A.Z. directs our attention to People v. Redmond (1969) 71 Cal.2d 745 (Redmond), where a judgment of conviction for burglary was reversed because our Supreme Court concluded there was insubstantial evidence of the defendant's guilt. (Id. at pp. 757, 760.) In Redmond, a man entered the living room of an elderly couple with his face entirely covered by a mask, said he knew they had $600, and demanded the money even after they denied having it. He left after striking the wife, who gave him $10 from her purse. (Id. at pp. 748-749.) The wife testified that the defendant, a television salesman, had visited her home the previous day on a sales call. She also testified the defendant resembled the robber and that "the robber was wearing the same coat as the television salesman"—a black and white tweed sports coat. (Ibid.) The wife identified the salesman from a lineup at a police station. She said she based her identification on the similarity of voice and some "expression across the eyes that . . . resembled" that of the salesman. (Id. at p. 750.) The defendant testified that the only tweed sport coat he owned was powder blue, and his parents, whom he lived with, testified that he did not have a black and white tweed sports coat. (Id. at p. 752.)

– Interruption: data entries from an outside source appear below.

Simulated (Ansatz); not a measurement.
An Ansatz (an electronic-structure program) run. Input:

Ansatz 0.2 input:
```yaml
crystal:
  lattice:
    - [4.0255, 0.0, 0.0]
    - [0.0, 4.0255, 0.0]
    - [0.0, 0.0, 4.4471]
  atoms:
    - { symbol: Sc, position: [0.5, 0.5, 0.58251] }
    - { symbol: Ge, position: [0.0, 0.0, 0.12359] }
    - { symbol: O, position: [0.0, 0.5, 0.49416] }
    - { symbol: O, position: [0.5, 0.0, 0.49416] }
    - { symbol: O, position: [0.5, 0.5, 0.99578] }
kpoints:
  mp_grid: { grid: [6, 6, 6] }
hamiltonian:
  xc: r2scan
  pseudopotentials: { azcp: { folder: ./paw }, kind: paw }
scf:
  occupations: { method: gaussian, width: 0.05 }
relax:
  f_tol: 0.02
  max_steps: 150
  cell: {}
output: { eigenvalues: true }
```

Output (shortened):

Concluding there was insubstantial evidence of identity, the Redmond court pointed out that at trial the wife "was not asked and did not state whether she recognized defendant either as her assailant or as the television salesman. On cross-examination she was not asked to identify defendant as the assailant but only as to whether she had identified him at the lineup. She said she 'wasn't sure' and 'wasn't quite sure' whether the man in the lineup was the television salesman. Although at the outset she said 'there is an expression across the eyes that I recognized, and I recognized the voice very definitely,' she subsequently stated that her identification was based upon a voice similarity and some expression in the eyes, and she finally testified that she told the officers that she was unable to identify defendant. The officer's testimony agreed . . . ." (Redmond, supra, 71 Cal.2d at p. 756.) The wife also did not testify that, at the time the crime was committed, she recognized the assailant as the television salesperson or that on some subsequent date she thought that the assailant and the salesperson might be the same person. (Id. at p. 757.) "[I]n [these] circumstances there is no basis for a conclusion that she identified defendant as her assailant or as the television salesman either at the trial or at the lineup." (Id. at p. 756.)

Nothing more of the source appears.